Did the First Amendment's guarantee of free exercise of religion apply in the Hobby Lobby case?
No. Instead of analyzing the case from a constitutional perspective, the high court examined whether the ACA’s contraception mandate complied with the requirements of a federal law, the Religious Freedom Restoration Act (RFRA)
Why didn’t the First Amendment apply in the Hobby Lobby case?
A Supreme Court decision by Justice Scalia called Employment Division v. Smith dealt with very similar arguments: members of a Native American church had taken peyote, an illegal drug, as part of religious ceremonies. When they were fired for taking peyote, and couldn’t get unemployment benefits because of the reason they were fired, they argued that the First Amendment to the U.S. Constitution, which guarantees a right to free exercise of religion, protected their use of peyote.
The Supreme Court disagreed, and held that laws that are generally applied to everyone and don’t target a religious practice don’t implicate the First Amendment’s free exercise right and thus aren’t subjected to a more rigorous analysis that would be more likely to find such laws unconstitutional and strike them down.
In response, Congress passed RFRA, which stated even if a law is generally applied and doesn’t target a religious practice, if the law substantially burdens a person’s exercise of their religion, courts should apply the more rigorous analysis known as strict scrutiny.

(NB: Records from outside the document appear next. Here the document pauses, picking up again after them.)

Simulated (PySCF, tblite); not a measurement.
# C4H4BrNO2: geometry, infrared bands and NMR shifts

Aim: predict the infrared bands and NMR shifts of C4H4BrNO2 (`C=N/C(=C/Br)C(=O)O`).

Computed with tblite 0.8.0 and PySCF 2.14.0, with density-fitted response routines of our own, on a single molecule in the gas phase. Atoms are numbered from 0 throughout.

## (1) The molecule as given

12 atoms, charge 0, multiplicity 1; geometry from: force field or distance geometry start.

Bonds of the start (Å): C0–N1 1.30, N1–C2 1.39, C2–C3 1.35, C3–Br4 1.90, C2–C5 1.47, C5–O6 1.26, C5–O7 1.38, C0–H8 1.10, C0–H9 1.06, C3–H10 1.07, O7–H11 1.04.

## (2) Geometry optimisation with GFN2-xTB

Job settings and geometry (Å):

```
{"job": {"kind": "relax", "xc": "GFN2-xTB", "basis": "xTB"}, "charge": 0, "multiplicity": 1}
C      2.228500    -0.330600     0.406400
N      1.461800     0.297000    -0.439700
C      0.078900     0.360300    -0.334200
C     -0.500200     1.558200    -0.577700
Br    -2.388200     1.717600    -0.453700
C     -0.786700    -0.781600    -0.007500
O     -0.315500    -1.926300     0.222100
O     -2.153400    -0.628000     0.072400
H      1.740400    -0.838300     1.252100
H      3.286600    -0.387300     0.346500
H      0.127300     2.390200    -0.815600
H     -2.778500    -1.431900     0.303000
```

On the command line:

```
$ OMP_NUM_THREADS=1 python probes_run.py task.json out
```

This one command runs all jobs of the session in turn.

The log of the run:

In the Hobby Lobby case, Hobby Lobby and Conestoga argued that even though Hobby Lobby is a for-profit business, it should be protected under RFRA, and that paying premiums for insurance that could be used to cover contraceptives was a substantial burden of the business’s religious rights. The companies also had arguments rooted in the First Amendment, but the Supreme Court held that it could resolve the case using only the statutory arguments.
What was the basis for the majority opinion?
Five justices (Alito, Scalia, Roberts, Thomas and Kennedy) agreed with Hobby Lobby, and held that closely-held corporations do have rights to the free exercise of their religion, and that paying for insurance that covered contraceptives was a substantial burden on those rights. In other words, Americans have the right to hold religious beliefs and the government cannot force them to act in ways that violate those beliefs.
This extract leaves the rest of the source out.